How many cops were involved in this raid?

Oh my god, there must have been at least eight to 10 officers, with rifles with lights on them, lights going every direction.... My grandchildren sometimes spend the night, but thank god they weren't here. That would have been really awful for them. But it was awful for us. I have never been arrested in my life. I have never had handcuffs on. They had us out in the hallway, and our neighbors, because it was really noisy, the neighbors were looking out the door and peeking out to see what as going on, it was so embarrassing, we were standing out there in our nightclothes. They let us back in the house when a captain showed up and said we could come back in the house. They made us sit on the couch while they searched the house for I don't know how long, for at least for about an hour and then they took my son. They said they were arresting him and they were taking him. When we went to the precinct they totally ignored us, there was so much activity at the precinct. I didn't know that they had raided about seven or eight other homes besides mine.

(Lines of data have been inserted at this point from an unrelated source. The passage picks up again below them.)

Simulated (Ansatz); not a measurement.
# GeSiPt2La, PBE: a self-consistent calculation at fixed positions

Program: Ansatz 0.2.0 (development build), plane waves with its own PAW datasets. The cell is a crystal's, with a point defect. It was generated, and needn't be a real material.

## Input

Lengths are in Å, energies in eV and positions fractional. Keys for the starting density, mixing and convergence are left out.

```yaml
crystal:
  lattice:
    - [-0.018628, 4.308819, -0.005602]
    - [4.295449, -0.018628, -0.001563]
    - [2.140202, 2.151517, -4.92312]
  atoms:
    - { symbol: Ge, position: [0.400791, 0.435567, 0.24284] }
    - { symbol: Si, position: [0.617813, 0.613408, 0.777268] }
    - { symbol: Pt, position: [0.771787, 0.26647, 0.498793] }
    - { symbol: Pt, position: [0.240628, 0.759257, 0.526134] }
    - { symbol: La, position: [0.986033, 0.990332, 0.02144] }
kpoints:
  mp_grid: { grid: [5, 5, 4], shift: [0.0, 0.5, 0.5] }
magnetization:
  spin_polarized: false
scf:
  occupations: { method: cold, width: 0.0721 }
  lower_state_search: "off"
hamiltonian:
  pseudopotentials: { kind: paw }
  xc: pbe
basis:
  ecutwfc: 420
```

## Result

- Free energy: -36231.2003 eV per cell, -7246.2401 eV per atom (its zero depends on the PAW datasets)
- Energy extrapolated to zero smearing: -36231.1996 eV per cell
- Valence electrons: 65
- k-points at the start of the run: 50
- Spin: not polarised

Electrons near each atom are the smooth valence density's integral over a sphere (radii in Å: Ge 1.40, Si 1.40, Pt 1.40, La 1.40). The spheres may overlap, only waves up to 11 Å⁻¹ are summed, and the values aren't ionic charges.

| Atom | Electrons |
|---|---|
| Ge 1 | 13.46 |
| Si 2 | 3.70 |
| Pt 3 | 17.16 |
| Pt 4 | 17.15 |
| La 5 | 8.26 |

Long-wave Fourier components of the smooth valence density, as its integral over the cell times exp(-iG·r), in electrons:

They did this all coordinated, the same night?

Right. They had a secret investigation going on. They were monitoring the boys' Facebook accounts and when they would arrest them, they would take their cell phones from them and they were going into their cell phones for conversations that they were having with each other and they put together this whole story where they decided they were a gang. They said they were guilty of conspiracies to commit murder, to sell drugs, to traffic guns, all this activity, that they said was supposedly going on. So they storm trooped the houses on December 5, 2012 and took 10 of these guys away. When we got to court, we found out that there was a secret indictment and they were being charged with all kinds of conspiracy charges. I have the grand jury indictment paperwork that we were able to get from the lawyer at the time. The DA painted them as if they were mobsters, something like John Gotti, as if they were organized criminals who were conspiring to further this gang activity by selling drugs and guns to supply this operation; that wasn't going on and he actually had no evidence that it was going on. What they did was take individual arrests that these kids previously had for possession of marijuana or possession of a firearm maybe a year or so before and they put this all together to make it look like this is what they were doing. These individual cases some of the boys had already went to court for, they made it a cumulative thing and said that it was in furtherance for the operation of a gang.

So they really didn't have any real evidence?

No. They didn't. Two of the boys went to trial. If it hadn't been such a serious matter, it would have been hilarious. The evidence that the DA brought up in court was from previous cases for minute grams of cocaine or minute grams of a burnt marijuana cigarette as evidence of possession of drugs—a burnt marijuana cigarette? This was his proof of drug sales.

There was no evidence against them but most of them were forced to cop a plea?

Yes, first of all they didn't know much about the legal system. You have these kids who have no experience, they have no money; it's not like we could pay for top notch lawyers to dispute any of this stuff. They all had a "criminal past." They were being told that they were facing eight to 25 years and that conspiracy charges were tough to beat and that more than likely they were going to be found guilty on something if they went to trial. And rather than face eight years or more, take a plea deal for two years or four years. My son was sentenced to two to six years. They were afraid, being young, being inexperienced, none of the parents had any experience in legal matters. We listened to these lawyers, we thought that was the best course of action to just take a plea deal and that happens a lot—all the time.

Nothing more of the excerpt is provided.